I recently acquired a Cool Attic / Ventamatic 30" belt drive whole house fan, model CX30BD2SPD. It also has a 1/3hp two speed motor, marked 1140 & 1725 rpm, with a 2" pulley, but driving a 6" pulley on the fan. This spins the fan at 380 & 575 rpm, very comparable to the current Dayton advertised speed. Because this fan is 6" larger and spins 25% faster it moves more than double the air the Dayton does, advertised 5400-7800 cfm.

To summarize...

Dayton 24": 6" pulley, fan speed: 370 / 560 rpm, air flow: 2500 / 3700 cfm (advertised)

Dayton 24": 8" pulley, fan speed: 285 / 430 rpm, air flow: ??? / ??? cfm (not enough)

Attic Cool 30": 6" pulley, fan speed: 380 / 575 rpm, air flow: 5400 / 7800 cfm (advertised, LOTS more than the 24")

Attic Cool 30": 8" pulley, fan speed: 285 / 430 rpm air flow: ??? / ??? cfm

Why not swap out for the larger fan with the 6" pulley? My attic doesn't have enough ventilation for it.

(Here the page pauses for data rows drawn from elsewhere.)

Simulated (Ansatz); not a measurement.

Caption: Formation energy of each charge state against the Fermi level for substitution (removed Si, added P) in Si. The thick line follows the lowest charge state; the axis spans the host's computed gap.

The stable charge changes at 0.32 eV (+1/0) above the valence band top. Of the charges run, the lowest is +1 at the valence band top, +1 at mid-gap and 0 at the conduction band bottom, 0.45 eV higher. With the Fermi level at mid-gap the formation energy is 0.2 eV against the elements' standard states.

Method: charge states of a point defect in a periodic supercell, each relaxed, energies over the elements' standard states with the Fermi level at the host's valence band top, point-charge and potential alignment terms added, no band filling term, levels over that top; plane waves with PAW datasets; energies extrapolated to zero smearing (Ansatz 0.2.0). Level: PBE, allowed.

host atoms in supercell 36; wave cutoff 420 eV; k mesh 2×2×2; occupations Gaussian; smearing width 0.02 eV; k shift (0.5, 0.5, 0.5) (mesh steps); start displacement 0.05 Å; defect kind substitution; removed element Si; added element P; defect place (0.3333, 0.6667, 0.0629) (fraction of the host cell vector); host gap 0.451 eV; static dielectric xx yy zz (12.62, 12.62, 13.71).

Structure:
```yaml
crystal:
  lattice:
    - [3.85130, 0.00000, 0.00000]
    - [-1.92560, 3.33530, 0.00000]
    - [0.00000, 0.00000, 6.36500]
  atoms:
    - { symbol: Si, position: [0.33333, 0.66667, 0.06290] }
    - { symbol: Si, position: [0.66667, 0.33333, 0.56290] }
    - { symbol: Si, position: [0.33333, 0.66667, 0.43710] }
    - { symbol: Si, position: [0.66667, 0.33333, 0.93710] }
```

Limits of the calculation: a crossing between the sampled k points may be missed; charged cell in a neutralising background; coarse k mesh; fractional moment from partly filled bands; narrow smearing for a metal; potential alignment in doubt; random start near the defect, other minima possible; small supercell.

I've thought about swapping the pulleys, putting the 6" on the 24" fan and the 8" on the 30" fan. I'm reasonably certain that would get the 24" up to the advertised 2500-3700 cfm. How can I estimate how much air the slowed-down 30" fan would move? Is it a linear function of speed, blade area, or some combination of the two?

Once I know how much air is moved, I can figure out how much more ventilation my attic might need for either one.

  • It's hard to tell what you want here. Changing the rough opening for the fan from 24" to 30" seems like a big job, so why not assume the CFM is linear and try the 6" pulley on the 24" fan? That seems very easy to test. I suspect calculating CFM based on RPM is non-trivial, but linear is probably close enough for your purposes.
    – JPhi1618
    Nov 25, 2019 at 21:15
  • 1
    What problem are you you trying to solve ? A whole house fan cools the house , not necessarily the attic. I have a 2 speed 24 " ( don't have the other numbers handy) and it makes good air flow through a 2500 sq.ft. house on "low" and gets the house to the outside temperature in several minutes . On" high" it makes too much breeze. for us. Our louver opening is about 30 X 3o ". Nov 25, 2019 at 21:16
  • I'm trying to get more air flow. I agree that reframing the opening from 24" to 30" is a big job, as is adding potentially several square feet of attic ventilation. I want to estimate the air flow for each combination so I can figure out how much ventilation I may need to add in the attic to make them work. Nov 25, 2019 at 21:20
  • Get one of those inexpensive air flow gauges and measure each one.
    – JACK
    Nov 25, 2019 at 21:24
  • I have a 30 X 30 louvered shutter in the ceiling ; but I could set either a 24" or 30" fan on the rafters with very little carpentry. Nov 26, 2019 at 1:54

2 Answers 2


unless the fan is shrouded or ducted and sealed to your ceiling it will be quite hard to tell how much air is moved because much of the air could just recirculate around the fan.

the simplest way is to

Area = pi * radius^2

B = fan pitch in inches / 12

C = fan rpm

1 rpm = air moved so many feet at 0% slippage or 100% efficiency

max theoretical cubic feet per min = A * B * C

i don't know what % slippage would occur, that would be based on how well the fan blade is designed. Then account for however much regurgitation of air around the fan due to no shroud gap and not sealed to ceiling. this also doesn't account for any varying blade pitch (i.e. more pitch near center less near tip).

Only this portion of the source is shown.